For me, it's the language that it's advocates use to describe it, I have yet to see an explanation of what it does, let alone what it is or how it works or what problems it's supposed to solve.
Every discussion of Urbit clips my bullshitometer.
I thought this stuff was so silly too until I read Yarvins resignation letter.
It goes someways to explain the esoteric nature of the tooling.
He sets out quite eloquently the reasons for it;
1. Laziness (which I think is a modest way of saying it wasn’t a priority to make the names good while they still tinker on it).
2. It’s not ready for prime time - urbit is becoming popular before it’s anywhere near ready for consumers. The esotericism helps keep people away who would be burned by an unpolished first experience.
3. Some of the things are conceptually new and given placeholder names that will be changed later when their purpose is better understood.
I actually think while building this stuff the reasons given make a lot of sense, especially the part about laziness - the idea of urbit contains some new concepts and it’s probably not a good idea to wed names to tools before they have been given time to be fleshed out.
i understand it as a pure functional OS running on a pure functional VM with a pure functional memory model (tree not buffer). IO is event sourced and thus the computer is deterministic. That makes possible some new stuff on top that any sensible person would do, so they did it.
It's an esoteric language artificially coupled to a finite pki designed to enrich early founders.
The language part doesn't allow anything new, nor does it do anything better - it's most similar to a lisp machine, but written in a much, much less expressive language.
It would be harmless if not for the pki part. It lives on ethereum anyway, it has no excuse to exist. Eth addresses or ens would work as well, but without the ponzi mechanics.
What does this response even mean? How can a language be coupled to PKI? Does the language implement it, or is it predicated on some implementation? How can that even "live on" ethereum in the first place?
What kind of fucked up problem statement results in this jargon bingo card being applicable?
The language itself is not coupled to the PKI. The PKI ("azimuth") is implemented as a contract on Ethereum. The OS ("arvo"), implemented in the language ("hoon"), has a networking module that respects the PKI, but also affords for (practically) infinite not-PKI-registered identities.

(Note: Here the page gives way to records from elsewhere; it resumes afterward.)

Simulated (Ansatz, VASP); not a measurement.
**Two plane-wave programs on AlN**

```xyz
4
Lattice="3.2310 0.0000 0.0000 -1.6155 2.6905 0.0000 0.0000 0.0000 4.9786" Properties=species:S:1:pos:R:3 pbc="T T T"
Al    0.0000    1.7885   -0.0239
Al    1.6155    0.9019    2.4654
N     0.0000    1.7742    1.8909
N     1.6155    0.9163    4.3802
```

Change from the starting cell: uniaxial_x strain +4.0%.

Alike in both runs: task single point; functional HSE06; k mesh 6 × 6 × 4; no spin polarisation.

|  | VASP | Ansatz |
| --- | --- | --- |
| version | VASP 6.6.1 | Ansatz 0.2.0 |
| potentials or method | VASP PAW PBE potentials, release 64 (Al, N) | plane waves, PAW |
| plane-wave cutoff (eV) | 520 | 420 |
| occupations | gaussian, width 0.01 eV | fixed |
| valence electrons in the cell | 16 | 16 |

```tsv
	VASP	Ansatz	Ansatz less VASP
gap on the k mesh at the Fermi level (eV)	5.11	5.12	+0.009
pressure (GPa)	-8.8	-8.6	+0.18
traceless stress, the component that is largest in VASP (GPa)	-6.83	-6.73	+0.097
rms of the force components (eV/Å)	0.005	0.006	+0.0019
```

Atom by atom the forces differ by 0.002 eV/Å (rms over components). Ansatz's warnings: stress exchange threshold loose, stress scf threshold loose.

A lot of people have written, fairly persuasively, about this on HN over the years ('lisper in particular has some good stuff). I'd just use the search bar rather than recapitulating the whole thing ever time this system comes up; better to keep this conversation about the work this person did, and not about whatever it is Yarvin is trying to do.
This actually made me interested in trying out the project. It's very beautiful.